Measuring Manager Performance: Dos and Don’ts

656316_tape-measureIn the first part of this discussion, I talked about the history of benchmarks and their shortcomings. In this article, I discuss their problematic impact on performance measurement – and their use in the hiring, firing, and retention of managers.

There is one truth in the investment industry: past performance is not a predictor of future performance.  So, with all the sophisticated tools now at our disposal, we are only a little further ahead in determining manager “skill” and whether this can reasonably be expected to be sustained in the future.  We are a lot better at determining the reasons we have earned that extra dollar – but only a little better at knowing how to generate that extra dollar in the future.

What makes measuring manager performance difficult over time is that there are so many moving parts. Investors tend to focus too closely on four main measurement tools – inflation, peer group comparisons, indexes, and statistical measures. Each of these is problematic for a number of reasons:

Inflation-Driven

This bogey does not meet any of the criteria outlined by CFA Institute in what constitutes an effective benchmark. It is not representative of an asset class, not transparent, not investable and not representative of a manager’s style/approach. The only positive with this measurement approach was the longer-term time frame accepted for determining success/failure. Its primary rationale was as a proxy for the long-term rate of growth of liabilities, which, ideally, the balanced fund managers would outpace.  However, it is only a crude approximation for the rate of growth of liabilities and, even then, only on for a fully-indexed defined benefit plan.

DB plan sponsors and their advisers today can, and should, determine the innate rates of growth in liabilities, related to both inflation (in the long-term) and movement in bond yields (in the short-term) used in placing discounted values on expected benefit streams. With this information they can determine what assets best match their liabilities, and can then determine the extent to which they match liabilities versus maximizing long-term returns.
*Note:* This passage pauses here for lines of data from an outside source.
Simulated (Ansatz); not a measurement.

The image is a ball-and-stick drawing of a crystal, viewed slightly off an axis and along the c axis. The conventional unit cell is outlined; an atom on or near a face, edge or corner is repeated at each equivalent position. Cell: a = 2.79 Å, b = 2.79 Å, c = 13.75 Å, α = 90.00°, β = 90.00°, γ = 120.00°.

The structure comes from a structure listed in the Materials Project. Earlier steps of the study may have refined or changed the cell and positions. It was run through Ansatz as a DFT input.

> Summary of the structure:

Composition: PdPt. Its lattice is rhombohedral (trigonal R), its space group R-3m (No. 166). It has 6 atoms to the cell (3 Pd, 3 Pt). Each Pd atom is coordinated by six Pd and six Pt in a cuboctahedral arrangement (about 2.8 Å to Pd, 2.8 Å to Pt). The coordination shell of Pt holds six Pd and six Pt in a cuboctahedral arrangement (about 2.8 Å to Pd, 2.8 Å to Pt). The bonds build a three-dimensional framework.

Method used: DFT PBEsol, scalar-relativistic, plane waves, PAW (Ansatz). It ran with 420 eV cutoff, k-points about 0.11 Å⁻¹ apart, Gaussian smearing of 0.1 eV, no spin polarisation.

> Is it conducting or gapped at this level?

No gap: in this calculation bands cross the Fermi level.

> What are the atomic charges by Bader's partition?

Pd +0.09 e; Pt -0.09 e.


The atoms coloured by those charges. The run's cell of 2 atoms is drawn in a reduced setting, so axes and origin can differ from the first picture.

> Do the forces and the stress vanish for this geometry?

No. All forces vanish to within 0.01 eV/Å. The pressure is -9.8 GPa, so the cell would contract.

However, the relevance of an inflation-related benchmark may be returning as inflation is a major element in the retirement income needs of a member of a DC plan.

Peer Group Sampling:

As mentioned earlier, peer group sampling now plays a backup role to index-focused tools – yet, still investment managers are, typically, more often hired or fired based on “relative” performance. A manager who exceeded his/her bogey (the index plus value-added target) might be terminated if the portfolio placed in the third or fourth quartile of a peer group sample – the manager achieving the primary goal, but, falling short on the secondary objective; or, on the other side, the manager could fall short on the primary objective, however, place in the second quartile and keep the client – and, probably, gather more assets from that client. So, peer group sampling, as a measurement tool, tends to create the most manager turnover activity.  And, in turn, managers are often more concerned with how they place against others year-by-year than how to maximize long-term value for the beneficiaries.  Mutual fund managers, operating in the areas of media scrutiny, are most prone to this effect.

As with the inflation bogey, the Median Fund does not meet the criteria of an effective measuring stick – it is not representative of any asset class or mandate, not specified in advance, not transparent and not investable.  In fact, the Median Fund does not exist.  Or, on the other hand, consistently underperforming other managers in the same area of investment can hardly be ignored entirely by both the sponsor and the manager.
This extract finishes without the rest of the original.